Policy —

App developers, here are 23 pages of suggestions from CA’s new privacy cops

Report is designed to complement law mandating mobile privacy policies.

California Attorney General Kamala Harris.
California Attorney General Kamala Harris.

In recent months the state of California has stepped up its efforts to enforce the California Online Privacy Protection Act (COPPA). In December, Attorney General Kamala Harris made an example of Delta Airlines, which had ignored a letter warning the carrier that it was in violation of COPPA. The statute requires every app which collects data about California users (which, practically speaking, means every app) to conspicuously post a privacy policy disclosing what information is collected and how it will be used.

In a new report, Harris's office offers an official set of recommendations for mobile app developers. California urges app developers to "minimize surprises to users from unexpected privacy practices." In addition to posting a standard privacy policy, the state also recommends the use of "special notices" to alert users when an app might be using data in a way the user might not expect. For example, when an app needs the user's location, the user is typically alerted and given the opportunity to allow or block the application from getting the current location. The state recommends using similar notices when an app collects other sensitive information.

The 23-page report offers a wide variety of other recommendations. Most of them are directed at app developers, but there are also recommendations for the companies that operate app stores, advertising networks, and wireless networks. The state recommends that app developers limit data collection, limit data retention, and avoid using global device identifiers that could be correlated across apps.

The report also recommends using encryption to handle data, limiting access to personal user data by employees, and designating an employee to periodically review an app's privacy practices to ensure that the privacy policy remains up to date.

Finally, the state recommends making privacy policies easy to read and easy to understand. For example, the report suggests presenting privacy information in a "grid or 'nutrition label for privacy'" format that "displays your privacy practices by data type."

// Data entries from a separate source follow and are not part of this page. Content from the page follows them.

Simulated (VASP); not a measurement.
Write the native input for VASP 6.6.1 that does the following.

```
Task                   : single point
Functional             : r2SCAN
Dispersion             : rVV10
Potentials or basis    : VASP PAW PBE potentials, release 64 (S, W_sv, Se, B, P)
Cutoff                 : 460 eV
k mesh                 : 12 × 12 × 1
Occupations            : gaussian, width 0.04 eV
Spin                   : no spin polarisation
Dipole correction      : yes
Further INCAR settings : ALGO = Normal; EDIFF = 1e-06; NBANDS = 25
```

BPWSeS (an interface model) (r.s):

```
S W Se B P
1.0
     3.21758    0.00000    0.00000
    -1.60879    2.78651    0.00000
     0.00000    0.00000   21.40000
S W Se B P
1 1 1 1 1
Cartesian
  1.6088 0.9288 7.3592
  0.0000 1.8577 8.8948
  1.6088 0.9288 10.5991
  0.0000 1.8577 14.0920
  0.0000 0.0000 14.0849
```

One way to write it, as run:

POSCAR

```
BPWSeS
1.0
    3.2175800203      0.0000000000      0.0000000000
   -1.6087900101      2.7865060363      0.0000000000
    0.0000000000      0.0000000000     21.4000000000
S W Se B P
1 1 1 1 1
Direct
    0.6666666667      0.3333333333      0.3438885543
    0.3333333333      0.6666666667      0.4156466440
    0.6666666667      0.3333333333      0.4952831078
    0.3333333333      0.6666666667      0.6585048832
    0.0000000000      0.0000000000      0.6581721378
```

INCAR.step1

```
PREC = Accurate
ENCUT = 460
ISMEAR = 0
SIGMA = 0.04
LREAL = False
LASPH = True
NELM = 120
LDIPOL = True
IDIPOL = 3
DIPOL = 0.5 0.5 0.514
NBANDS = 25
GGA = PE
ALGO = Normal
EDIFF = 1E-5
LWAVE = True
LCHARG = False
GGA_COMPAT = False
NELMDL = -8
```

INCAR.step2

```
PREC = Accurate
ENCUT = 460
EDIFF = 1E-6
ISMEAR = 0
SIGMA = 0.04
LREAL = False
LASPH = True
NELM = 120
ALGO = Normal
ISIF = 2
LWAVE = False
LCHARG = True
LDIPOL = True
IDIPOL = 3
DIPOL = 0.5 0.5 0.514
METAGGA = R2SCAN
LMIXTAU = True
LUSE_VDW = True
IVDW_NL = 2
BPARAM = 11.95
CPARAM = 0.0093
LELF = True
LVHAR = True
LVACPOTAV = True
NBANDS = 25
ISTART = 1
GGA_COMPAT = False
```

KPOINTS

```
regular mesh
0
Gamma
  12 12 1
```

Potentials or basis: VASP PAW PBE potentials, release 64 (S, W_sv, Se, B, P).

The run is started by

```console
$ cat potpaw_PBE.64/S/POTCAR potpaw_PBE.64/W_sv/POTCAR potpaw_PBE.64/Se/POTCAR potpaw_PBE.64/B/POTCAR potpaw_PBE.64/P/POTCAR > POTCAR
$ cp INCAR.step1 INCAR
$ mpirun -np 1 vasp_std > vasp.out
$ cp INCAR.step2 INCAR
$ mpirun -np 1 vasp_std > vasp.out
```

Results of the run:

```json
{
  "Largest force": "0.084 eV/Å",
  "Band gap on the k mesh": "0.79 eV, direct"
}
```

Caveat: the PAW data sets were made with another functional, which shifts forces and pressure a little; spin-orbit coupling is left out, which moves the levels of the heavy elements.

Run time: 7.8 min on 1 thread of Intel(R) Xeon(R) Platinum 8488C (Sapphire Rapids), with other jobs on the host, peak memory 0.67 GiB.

These seem like sensible suggestions. And for the most part that's all they are: suggestions. The state's authority to regulate mobile data practices flows from the provisions of the COPPA, which don't mention most of the recommendations in the AG's report. To comply with California law, all you have to do is write a privacy policy accurately describing your data practices and post it somewhere your users can easily find it. The law doesn't say anything about "special notices," minimizing collection of sensitive information, encryption, or most of the other topics covered by the report.

"The recommendations go beyond the law," Special Assistant Attorney General Travis LeBlanc acknowledged in a Wednesday interview. "The law sets the floor for what everyone needs to do."

But he said the state hoped to "move the discourse forward" by educating mobile developers about what state officials view as the best practices for mobile privacy. The report, he says, "walks them through in plain English what they need to think about in terms of privacy."

He said the state planned to follow-up the report with training sessions in the spring, which will be targeted at smaller developers that can't afford to hire full-time privacy experts to craft their privacy policies.

At the same time as it deploys the carrot of helpful advice, the state also plans to continue using the stick of stricter enforcement. LeBlanc told us that the state expected to file another lawsuit in the next month or two against a mobile app developer that had failed to comply with COPPA's requirement of a conspicuous privacy policy. And LeBlanc says that the next step will be to begin enforcing the substance of privacy policies: ensuring that what companies say in their privacy policies matches what they actually do with user data.